Left Termination of the query pattern countstack_in_2(g, a) w.r.t. the given Prolog program could successfully be proven:

0 Prolog
1 PrologToDTProblemTransformerProof (⇐)
2 TRIPLES
3 TriplesToPiDPProof (⇐)
4 PiDP
5 DependencyGraphProof (⇔)
6 PiDP
7 PiDPToQDPProof (⇐)
8 QDP
9 UsableRulesReductionPairsProof (⇔)
10 QDP
11 PisEmptyProof (⇔)
12 YES

(0) Obligation:

Clauses:

countstack(empty, X) :- ','(!, eq(X, 0)).
countstack(S, X) :- ','(pop(S, nil), ','(!, ','(popped(S, Pd), countstack(Pd, X)))).
countstack(S, s(X)) :- ','(pop(S, P), ','(head(P, H), ','(tail(P, T), ','(popped(S, Pd), countstack(push(H, push(T, Pd)), X))))).
pop(empty, X1).
pop(push(P, X2), P).
popped(empty, empty).
popped(push(X3, Pd), Pd).
head(nil, X4).
head(cons(H, X5), H).
tail(nil, nil).
tail(cons(X6, T), T).
eq(X, X).

Queries:

countstack(g,a).

(1) PrologToDTProblemTransformerProof (SOUND transformation)

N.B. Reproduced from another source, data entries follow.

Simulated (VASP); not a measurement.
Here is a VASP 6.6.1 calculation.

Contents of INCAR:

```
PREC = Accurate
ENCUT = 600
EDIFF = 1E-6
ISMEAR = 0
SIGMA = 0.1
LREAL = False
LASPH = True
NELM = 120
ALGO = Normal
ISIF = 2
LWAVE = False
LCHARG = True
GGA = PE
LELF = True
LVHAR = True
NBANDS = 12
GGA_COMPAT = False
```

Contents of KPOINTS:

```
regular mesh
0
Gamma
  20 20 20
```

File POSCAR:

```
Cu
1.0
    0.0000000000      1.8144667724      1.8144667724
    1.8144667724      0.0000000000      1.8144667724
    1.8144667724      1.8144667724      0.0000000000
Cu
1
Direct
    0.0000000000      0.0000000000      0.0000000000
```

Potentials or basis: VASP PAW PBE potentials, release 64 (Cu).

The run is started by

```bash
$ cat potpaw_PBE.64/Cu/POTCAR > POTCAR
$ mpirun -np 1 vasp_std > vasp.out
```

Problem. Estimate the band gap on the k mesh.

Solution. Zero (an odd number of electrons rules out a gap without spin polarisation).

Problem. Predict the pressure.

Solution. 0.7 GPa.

Built DT problem from termination graph.

(2) Obligation:

Triples:

countstack1(push(nil, T24), T13) :- countstack1(T24, T13).
countstack1(push(cons(T71, T72), T73), s(T32)) :- countstack1(push(T71, push(T72, T73)), T32).

Clauses:

countstackc1(empty, 0).
countstackc1(push(nil, T24), T13) :- countstackc1(T24, T13).
countstackc1(push(cons(T71, T72), T73), s(T32)) :- countstackc1(push(T71, push(T72, T73)), T32).

Afs:

countstack1(x1, x2)  =  countstack1(x1)

(3) TriplesToPiDPProof (SOUND transformation)

We use the technique of [LOPSTR]. With regard to the inferred argument filtering the predicates were used in the following modes:
countstack1_in: (b,f)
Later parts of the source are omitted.